Surprises In The Apple App Store Review Guidelines

We get asked about a myriad of crazy and wonderful ideas for App Development for iOS / iPhone / iPad / Android. My first piece of advice to all new customers is to read Apple’s App Store Review Guidelines. They contain some wonderful hidden gems that can completely blow an App idea out of the water. Here’s a few of our favourite hidden secrets from the guidelines.

No Emergency Services

Section 5.1.5 of the guidelines contains the sentence “Location-based APIs shouldn’t be used to provide emergency services…”. This means that you should not submit an App to Apple for approval that uses the GPS sensor (or other location detecting mechanisms) for providing the location of the user to emergency services. Presumably the reason for this is so that Apple can (sensibly) avoid being sued if someone dies or suffers serious illness or injury because the location services on their iPhone failed to report the location correctly to the emergency App. If you are thinking that no-one would ever want to create an App that does this, you would be wrong! About five years ago we were approached to build just such an App! Fortunately our knowledge of the guidelines meant that we could immediately tell the customer this before they invested any money in their App idea!

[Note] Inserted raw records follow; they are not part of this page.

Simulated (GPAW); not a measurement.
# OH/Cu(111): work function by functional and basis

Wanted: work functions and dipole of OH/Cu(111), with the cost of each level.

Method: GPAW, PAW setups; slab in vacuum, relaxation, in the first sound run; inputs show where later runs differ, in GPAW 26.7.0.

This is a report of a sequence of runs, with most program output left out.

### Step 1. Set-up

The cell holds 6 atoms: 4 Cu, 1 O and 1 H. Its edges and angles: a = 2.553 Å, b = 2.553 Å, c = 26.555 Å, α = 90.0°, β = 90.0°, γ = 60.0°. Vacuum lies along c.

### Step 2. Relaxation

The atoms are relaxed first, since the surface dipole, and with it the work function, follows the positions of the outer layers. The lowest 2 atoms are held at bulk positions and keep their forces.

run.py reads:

Bypassing Apple’s Digital Subscription Model

Section 3.1.3 (b) of the guidelines says “You must not directly or indirectly target iOS users to use a purchasing method other than in-app purchase, and your general communications about other purchasing methods must not discourage use of in-app purchase.” This means that if your app allows a digital subscription or other digital purchases, you can’t entice the users away from the App to purchase directly on your web site or anywhere else! You could not, for example, provide a link in your App to your web site that allows users to sign up for your service there. Apple want their 30% and you have to give it to them!

No Copying!

Section 4.1 has the wording “Don’t simply copy the latest popular app on the App Store, or make some minor changes to another app’s name or UI and pass it off as your own.” This means that you should not create a new App called “Wingy Birds” just because you like the popular “Flappy Birds” App. Having said that, there do seem to be an awful lot of clone Apps out there on Apple’s store, so many attempts at copying do seem to sneak through. We would strongly advise our clients to never attempt this though!

Do Not Be Creepy

My favourite from section 4.2 is “If your App doesn’t provide some sort of lasting entertainment value, or is just plain creepy, it may not be accepted.” I think that this speaks for itself!


The Apple guidelines are not technical and anyone intending to have an App created should be able to read and understand them. Always be cautious and assume that Apple will reject your App if you are sailing close to the wind. You can always call Apple if you want to get their view, however, they are unlikely to give you a definitive answer, but you will probably be able to read between the lines in their response!

Nick McKenna
Since 2004, Nick McKenna, BSc, MBCS Biography has been the CEO of McKenna Consultants. McKenna Consultants is a bespoke software development based in North Yorkshire, specialising in Cloud development, mobile App development, progressive web App development, systems integration and the Internet of Things development. Nick also holds a First Class Degree in Computer Science (BSc) and wrote his first computer program at the age of nine, on a BBC Micro Model B computer. For the last 21 years, Nick has been a professional computer programmer and software architecture. Nick’s technical expertise includes; Net Core, C#, Microsoft Azure, Asp.Net, RESTful web services, eProcurement, Swift, iOS mobile development, Java, Android mobile development, C++, Internet Of Things and more. In addition, Nick is experienced in Agile coaching, training and consultancy, applying modern Agile management techniques to marketing and running McKenna Consultants, as well as the development of software for clients. Nick is a Certified Enterprise Coach (Scrum Alliance), SAFe Program Consultant (SAI), Certified LeSS Practitioner (LeSS) and Certified Scrum@Scale Practitioner. Outside the office, Nick is a professional scuba diver and he holds the rank of Black Belt 5th Dan in Karate.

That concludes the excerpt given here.